Analytics » Upload Tool » Uploading Data from NoSQL Databases
If you have any applications that stores data in NoSQL databases like MongoDB, Cassandra, Apache Hadoop Hive, Cloudera Hadoop and Hortonworks Hadoop, then you can use Upload Tool to pull data from your databases and upload the same into Virtutem Analytics.
In this section, we will discuss about how to upload data from your local databases into Virtutem Analytics . You can also read about how to configure the Upload tool to periodically upload/synchronize the data from your databases into Virtutem Analytics .
Virtutem Analytics Upload Tool can be downloaded from this page .
You learn more on installing the upload tool and configuring the common parameters (like proxy settings etc., ) for the tool at this page.
You could also upload data from your Local NoSQL databases like MongoDB, Cassandra etc., using the Upload tool. To do this, you need to download and install the Upload tool in your local network and set the proxy setting (if your network has a proxy server setup). Ensure that the Upload tool can connect to your database from the machine in which its installed.
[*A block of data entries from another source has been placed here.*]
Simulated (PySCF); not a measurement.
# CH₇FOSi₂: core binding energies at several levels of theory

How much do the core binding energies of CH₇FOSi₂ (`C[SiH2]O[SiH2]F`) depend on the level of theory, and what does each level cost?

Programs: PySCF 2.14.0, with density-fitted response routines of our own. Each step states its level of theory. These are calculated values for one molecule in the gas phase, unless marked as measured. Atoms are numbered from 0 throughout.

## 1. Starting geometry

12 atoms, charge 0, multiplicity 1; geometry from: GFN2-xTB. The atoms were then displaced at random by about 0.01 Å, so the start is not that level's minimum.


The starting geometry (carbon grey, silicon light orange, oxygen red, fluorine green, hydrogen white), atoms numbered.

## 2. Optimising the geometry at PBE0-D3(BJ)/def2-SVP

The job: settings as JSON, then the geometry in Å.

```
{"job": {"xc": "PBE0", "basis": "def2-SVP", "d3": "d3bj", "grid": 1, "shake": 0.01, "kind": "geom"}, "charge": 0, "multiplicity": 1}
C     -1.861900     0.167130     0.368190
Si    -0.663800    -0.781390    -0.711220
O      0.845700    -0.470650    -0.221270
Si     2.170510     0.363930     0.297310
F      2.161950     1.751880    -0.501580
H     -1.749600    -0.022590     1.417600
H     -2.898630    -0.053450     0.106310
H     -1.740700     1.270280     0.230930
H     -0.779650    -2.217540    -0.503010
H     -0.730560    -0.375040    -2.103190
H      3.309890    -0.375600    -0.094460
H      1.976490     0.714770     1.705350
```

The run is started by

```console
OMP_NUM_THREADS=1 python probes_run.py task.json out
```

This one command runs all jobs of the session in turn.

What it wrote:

The following table consists of the default setting for connecting MongoDB.
Database | DBTYPE | Port (default) |
Mongodb | mongodb | 27017 |
The example in the following screenshot illustrates the connection settings for MongoDB.
The following are the parameters that are to be given in database_connection_params.conf file of the Upload tool:
DBTYPE | Specify your local NoSQL database type as mongodb |
HOSTNAME | Host name of your computer in which the database is running, i.e., the name of the computer where your database is running. |
PORT | The port number used by the database server. (Refer to the above table to know the default port number of MongoDB). |
USERNAME | Your local MongoDB database login name. |
PASSWORD | Password for accessing your local MongoDB database. |
DBNAME | Your local MongoDB database name from which the data is to be uploaded. |
Once you have configured the above setting, you need to provide the MongoDB find queries that are to be executed in your local database to fetch data and upload the same into Virtutem Analytics . To learn about how to specify these queries and executing the upload tool click here.
The following table consists of the default setting for connecting to a NoSQL Database that support JDBC (Java Database Connectivity) driver connectivity.
Database | DBTYPE | Driver Class Name | Connection URL | Port (default) |
Apache Cassandra | cassandra | org.apache.cassandra.cql.jdbc.CassandraDriver | jdbc:cassandra://<hostname>:<port>/<keyspacename> | 9160 |
You can download the Cassandra JDBC driver from here .
Database | DBTYPE | Driver Class Name | Connection URL | Port (default) |
Apache Hadoop Hive | apachehive | HiveServer JDBC Driver: org.apache.hadoop.hive.jdbc.HiveDriver | HiveServer Connection URL: jdbc:hive://<hostname>:<port>/<dbname> HiveServer2 Connection URL: jdbc:hive2://<host>:<port>/<dbname> | 10000 |
Cloudera Hadoop Hive | clouderahive | HiveServer JDBC Driver: org.apache.hadoop.hive.jdbc.HiveDriver | HiveServer Connection URL: jdbc:hive://<hostname>:<port>/<dbname> HiveServer2 Connection URL: jdbc:hive2://<host>:<port>/<dbname> | 10000 |
Hortonworks Hadoop Hive | hortonworkshive | HiveServer JDBC Driver: org.apache.hadoop.hive.jdbc.HiveDriver | HiveServer Connection URL: jdbc:hive://<hostname>:<port>/<dbname> HiveServer2 Connection URL: jdbc:hive2://<host>:<port>/<dbname> | 10000 |
Note: Related JDBC driver will be available in the Hive and Hadoop install directory of the corresponding database.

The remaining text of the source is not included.